Podman in a container

No

Privileged Or Rootless

Rootless

Upstream Latest Release

Yes

Additional environment details

$ nvidia-container-cli info
NVRM version:   550.78
CUDA version:   12.4

Device Index:   0
Device Minor:   0
Model:          NVIDIA GeForce RTX 3080 Ti
Brand:          GeForce
GPU UUID:       GPU-c61acb21-8716-6540-271c-39beab917d03
Bus Location:   00000000:01:00.0
Architecture:   8.6

Additional information

No response

mheon commented 6 months ago

Any chance you can get us the JSON being sent by the container create request (the first podman_client.containers.run)? I don't have an nvidia card and as such can't use CDI to try and reproduce.

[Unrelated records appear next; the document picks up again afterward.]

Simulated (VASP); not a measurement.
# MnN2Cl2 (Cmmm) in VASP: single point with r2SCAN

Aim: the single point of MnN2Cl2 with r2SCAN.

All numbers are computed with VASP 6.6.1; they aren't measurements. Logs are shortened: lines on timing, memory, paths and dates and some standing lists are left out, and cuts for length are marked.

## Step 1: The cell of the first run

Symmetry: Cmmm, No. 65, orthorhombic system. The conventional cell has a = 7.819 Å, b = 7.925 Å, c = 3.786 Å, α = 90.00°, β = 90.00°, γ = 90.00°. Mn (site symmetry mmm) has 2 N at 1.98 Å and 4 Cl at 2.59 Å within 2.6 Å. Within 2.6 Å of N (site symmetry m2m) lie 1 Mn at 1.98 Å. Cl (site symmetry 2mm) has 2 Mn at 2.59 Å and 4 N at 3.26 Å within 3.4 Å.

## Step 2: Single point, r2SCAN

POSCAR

jennydaman commented 6 months ago

Sure.

the python code

client.containers.run('registry.access.redhat.com/ubi9:9.4-947.1714667021', ['nvidia-smi', '-L'], device_requests=[ docker.types.DeviceRequest(count=1, capabilities=[['gpu']]) ])

sends this JSON to the socket:

{
  "Hostname": null,
  "Domainname": null,
  "ExposedPorts": null,
  "User": null,
  "Tty": false,
  "OpenStdin": false,
  "StdinOnce": false,
  "AttachStdin": false,
  "AttachStdout": true,
  "AttachStderr": true,
  "Env": null,
  "Cmd": [
    "nvidia-smi",
    "-L"
  ],
  "Image": "registry.access.redhat.com/ubi9:9.4-947.1714667021",
  "Volumes": null,
  "NetworkDisabled": false,
  "Entrypoint": null,
  "WorkingDir": null,
  "HostConfig": {
    "NetworkMode": "default",
    "DeviceRequests": [
      {
        "Driver": "",
        "Count": 1,
        "DeviceIDs": [],
        "Capabilities": [
          [
            "gpu"
          ]
        ],
        "Options": {}
      }
    ]
  },
  "NetworkingConfig": null,
  "MacAddress": null,
  "Labels": null,
  "StopSignal": null,
  "Healthcheck": null,
  "StopTimeout": null,
  "Runtime": null
}
rrbanda commented 6 months ago

@jennydaman does the following help ? https://docs.nvidia.com/datacenter/cloud-native/container-toolkit/latest/install-guide.html#configuring-podman , basically using nvidia-container-toolkit

jennydaman commented 6 months ago

@rrbanda that is unrelated to this issue.

Podman implements the Docker API in an attempt to be compatible with Docker. This issue is about the DeviceRequests field of Docker's API, which is different from CDI (container device interface).

seb-835 commented 5 months ago

Hi, thanks @jennydaman for this thread, i got the same behaviour when trying to manage podman through the Docker API. And i do not see any piece of podman code handling the DeviceRequests field from docker API.

@mheon is there something we can do to help ?